March 6, 2014

Russia, Ukraine, and Crimea: the ex-wife analogy

From the NYT:
Steeped in Bloody History, and Seeing a Chance to Rewrite It 
By ANDREW HIGGINS   MARCH 6, 2014

SEVASTOPOL, Ukraine — Drawing on his experiences as a young artillery officer in imperial Russia’s military during the 1853-56 Crimean War, Leo Tolstoy described in “Sevastopol Sketches” how a wounded Russian soldier whose leg had been amputated above the knee coped with agonizing pain. 
“The chief thing, your honor, is not to think,” Tolstoy’s amputee remarked, “If you don’t think, it is nothing much. It mostly all comes from thinking.” 
It is advice, however, that virtually nobody in Crimea,particularly not here in Sevastopol, shows any sign of heeding. With nearly every other street named after a Russian general or a gruesome battle, its lovely seafront promenade dominated by a “monument to sunken ships” and its central square named after the imperial admiral who commanded Russian forces against French, British and Turkish troops in the 19th century, Sevastopol constantly feeds thoughts of war and its agonies. 
Bombarded with reminders of the Crimean War, which involved a yearlong siege of the city, and World War II, when the city doggedly resisted Nazi forces until finally falling in July 1942, Sevastopol has never stopped thinking about wartime losses — and has never been able to cope with the amputation carried out in 1954 by the Soviet leader Nikita Khrushchev. 
Wielding a pen instead of a knife, Khrushchev ordered Sevastopol and the rest of the Crimea transferred to the Ukrainian Soviet Socialist Republic. At the time, the operation caused little pain, as both Russia and Ukraine belonged to the Soviet Union, which chloroformed ethnic, linguistic and cultural divisions with repression. 
When Ukraine became a separate independent nation at the end of 1991, however, Sevastopol — the home of Russia’s Black Sea Fleet since the 18th century — began howling, culminating in the Crimean Parliament’s decision on Thursday to hold a referendum on March 16 on whether to break away from Ukraine and become formally part of Russia once again. 
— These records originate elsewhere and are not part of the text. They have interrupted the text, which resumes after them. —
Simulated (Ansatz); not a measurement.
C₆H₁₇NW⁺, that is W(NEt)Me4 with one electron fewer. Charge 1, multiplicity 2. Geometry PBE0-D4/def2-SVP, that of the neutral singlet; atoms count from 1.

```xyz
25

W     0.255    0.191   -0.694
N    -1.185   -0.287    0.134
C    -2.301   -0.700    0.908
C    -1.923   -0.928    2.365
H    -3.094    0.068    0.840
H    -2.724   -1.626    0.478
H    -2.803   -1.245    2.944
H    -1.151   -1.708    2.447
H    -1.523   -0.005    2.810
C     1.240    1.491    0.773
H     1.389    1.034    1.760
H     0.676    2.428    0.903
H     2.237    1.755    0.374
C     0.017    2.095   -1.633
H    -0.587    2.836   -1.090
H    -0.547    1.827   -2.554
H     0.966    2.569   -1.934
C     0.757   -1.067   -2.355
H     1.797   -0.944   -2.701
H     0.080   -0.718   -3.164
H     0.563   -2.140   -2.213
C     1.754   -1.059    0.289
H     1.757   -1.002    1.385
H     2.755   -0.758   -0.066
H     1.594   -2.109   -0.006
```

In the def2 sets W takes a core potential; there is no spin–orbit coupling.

Here's an analogy for the way Russians see Crimea, especially Sevastopol. Say your family has owned a beautiful vacation property on the beach for generations where many of your family's memories were written. Years ago your new bride so charmed your grandmother that grandma rewrote her will to leave it to her personally. That seemed like a sweet, meaningless gesture because you were hitched for life, right?

But years after grandma died, the company you'd started went under and your wife left you. Since you got divorced, your ex-wife has been letting you use the beach house about as often as you can get away, so it hasn't really been an issue. And your mutual children will inherit it, right? And, now that you are back on your feet financially, you figured it was only a matter of time until you won her back.

But you just heard your ex-wife wants to marry your arch-rival in business, the man who ruined your company, especially with all the underhanded things he did after you agreed to sell an interest to him. He's incredibly pushy and entitled, so you can just picture him never letting you use the beach house, and then leaving it to all his kids from his first wife, or maybe they'll have some kids of their own. Whatever he's scheming it's got you hot under the collar.

So, you break into the summer house on the beach and now you are in there. You figure your ex-wife and her new husband aren't brave enough to throw you out physically, and if they try to take you to court, you can always publicize all the bad things her new husband has done over the years to get so rich.

Sounds like a plan, right? (Okay, admittedly, you've been drinking kind of heavily since you heard the news about your ex-wife, but, like the song advises, you've sent for lawyers, guns, and money, so what could possibly go wrong?)
 

19 comments:

  1. "...the man who ruined your company."

    Lots of East Indians, Kenyans, Lesothans, etc. are convinced that their parents and grandparents chased out the British on their own. Defeated them in some way. Steve's sentiment is just as delusional.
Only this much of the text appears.